Sunday, July 17, 2011


Fw: SPECIAL EDITION Risk/Reward Vol. 66




THIS IS NOT INVESTMENT OR TAX ADVICE.  IT IS A PERSONAL REFLECTION ON INVESTING.  RELY ON NOTHING STATED HEREIN.
 
Today marks the one year anniversary of my rebirth as a market participant.  At various times in my past, I actively managed my money or had others do so.  In 2006,  when I moved to Eau Claire, I liquidated virtually all of our holdings and invested them in jumbo money market accounts.  I missed the run up of 2007, but I missed the  2008-2009 crash as well.   Barb and I decided to re-enter the market one year ago today.
 
On May 10, 2010, I purchased my first 12 positions which are listed on the attached spread sheet  (column B is the price as of the close yesterday; column D is my purchase price on May 10, 2010).  I purchased these for their yield and with the stated objective of achieving a 6% pre tax annual return as detailed in Vol. 1 of Risk/Reward set forth below.  I later modified this objective to a 7% return and placed these securities in Baskerville ("...the 7% solution".. of Sherlock Holmes' fame) Fund I.  
 
One year on (as of the close yesterday), I am pleased to report that I still own 11 of the 12 positions and have added to many of these.  The only position that I sold was Annaly Capital (NLY) which I did last quarter in anticipation of the end of QE2 and a rise in short term interests rates which are the life blood of  NLY (a real estate investment trust that profits from the spread between short term borrowing rates and the rates on guaranteed mortgages which it buys from Fannie and Freddie).
 
Moreover, although my objective has been and continues to be 6 (then 7)%, I have made 24%---7% in dividends/distributions and 17% in principal appreciation (increase in share price).  Although my benchmark is 7%, I also compare favorably with the Dow Jones Industrial Average which likewise increased in principal 17% over the past year, but which only returned 2.7% in dividend yield.
 
Although I am pleased, I have no intention of resting on laurels.  There is always the challenge of tomorrow and the need to be ever vigilant---especially considering I now occupy over 200 positions (separate buy points) in 80 different companies (for example, I have 4  positions in AT&T (T) and a similar number in Windstream (WIN).  But it is always worthwhile to know how one has done.  Remember what our friend Lord Kelvin said:   " To measure is to know."

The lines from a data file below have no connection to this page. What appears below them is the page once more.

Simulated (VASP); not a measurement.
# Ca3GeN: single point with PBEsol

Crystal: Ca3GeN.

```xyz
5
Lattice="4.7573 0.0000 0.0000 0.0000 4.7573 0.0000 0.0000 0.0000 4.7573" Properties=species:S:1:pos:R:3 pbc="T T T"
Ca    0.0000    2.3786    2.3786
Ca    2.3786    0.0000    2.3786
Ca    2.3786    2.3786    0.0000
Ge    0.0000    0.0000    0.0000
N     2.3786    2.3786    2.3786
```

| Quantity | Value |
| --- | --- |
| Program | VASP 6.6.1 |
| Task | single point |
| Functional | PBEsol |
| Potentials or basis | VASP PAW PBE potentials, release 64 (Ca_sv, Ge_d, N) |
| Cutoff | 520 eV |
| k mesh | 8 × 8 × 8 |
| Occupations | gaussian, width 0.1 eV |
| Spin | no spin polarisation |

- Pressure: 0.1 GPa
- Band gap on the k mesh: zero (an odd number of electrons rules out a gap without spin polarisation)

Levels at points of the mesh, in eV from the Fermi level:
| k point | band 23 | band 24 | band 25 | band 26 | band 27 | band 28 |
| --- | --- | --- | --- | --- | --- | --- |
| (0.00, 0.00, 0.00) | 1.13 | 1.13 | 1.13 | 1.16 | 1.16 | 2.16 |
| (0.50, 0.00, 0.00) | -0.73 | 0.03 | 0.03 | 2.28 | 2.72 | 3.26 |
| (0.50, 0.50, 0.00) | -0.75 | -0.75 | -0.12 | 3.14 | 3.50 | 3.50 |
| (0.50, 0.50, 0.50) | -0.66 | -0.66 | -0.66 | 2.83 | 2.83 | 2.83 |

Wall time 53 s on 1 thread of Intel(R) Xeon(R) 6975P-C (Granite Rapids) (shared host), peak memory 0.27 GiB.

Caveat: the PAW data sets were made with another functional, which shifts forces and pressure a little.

From: Busch, John A (14977)
Sent: Monday, June 28, 2010 5:04 PM
Subject: Risk/Reward vol. 1

This is my first Risk/Reward posting.  I send it to each of you with the expectation that you will respond to me individually or to the group.  Absent any response (and by that I mean some substantive input), I will assume you have no interest and will not send you any further postings.

As I have explained to each of you, I am in search of a 6%, pre tax return.  Throughout most of my life, this would have been a layup.  From 1969 through 1997, the 10 Treasury rarely fell below 6%.  From 1980 through 1985, they never fell below 10%.  So, at this stage in my life all I need is a little inflation.  Indeed, right now 90% of my money is parked,  waiting for that to happen.  Unfortunately, it looks like we are into a prolonged period of stagflation and perhaps deflation.   So, Barb and I decided to get off our duffs, and to become more active money managers.

Typically, persons of my age (59) are counseled to be 60% in fixed income; primarily bonds.   In normal times, I would agree.  However since, 2008, the "flight to safety" has resulted in an unprecedented inflow into bonds and bond funds.  In 2008-2009, $400billion of new money went into bond funds while $300billion left stock funds.  As a consequence, bond yields (government, municipal and corporate) are depressed----I believe well below their relative risk (Any contrary opinions are hereby solicited).   Congratulations to those who were into bonds before 2008.  I hope you enjoy the return and/or the premium you get if you decide to sell.   I hold a few, but only as an experiment to determine how easy/difficult they are to liquidate.

Equity has been a difficult source of gain, at least for the indiscriminate.  The S&P500 and the DJIA have both actually lost ground over the past 10 years.   Indeed, the old saws of "Buy and hold" and  "Buy an index fund" have been losing propositions.   Market timers, such as Bill O'Neill of IBD fame, have done well because they do not allow themselves to ever take more than an 8% loss on any one stock and they exit the market all together when it is in distribution/correction.  For instance, O'Neill is basically in cash right now.

In time such as these, Cramer counsels purchasing high quality dividend stocks that are "accidentally" cheap and selling them if they dip too much or if the market takes off and you can do better in growth stocks.  For people my age he would have us stay mostly in these widow and orphan plays.   In another email I will send you my current holdings and my watch list for comment and criticism.

I am beginning to study preferred stocks.  As you know, the financial sector dominates in this area and they are thinly traded, but I am in the process of identifying some that make sense.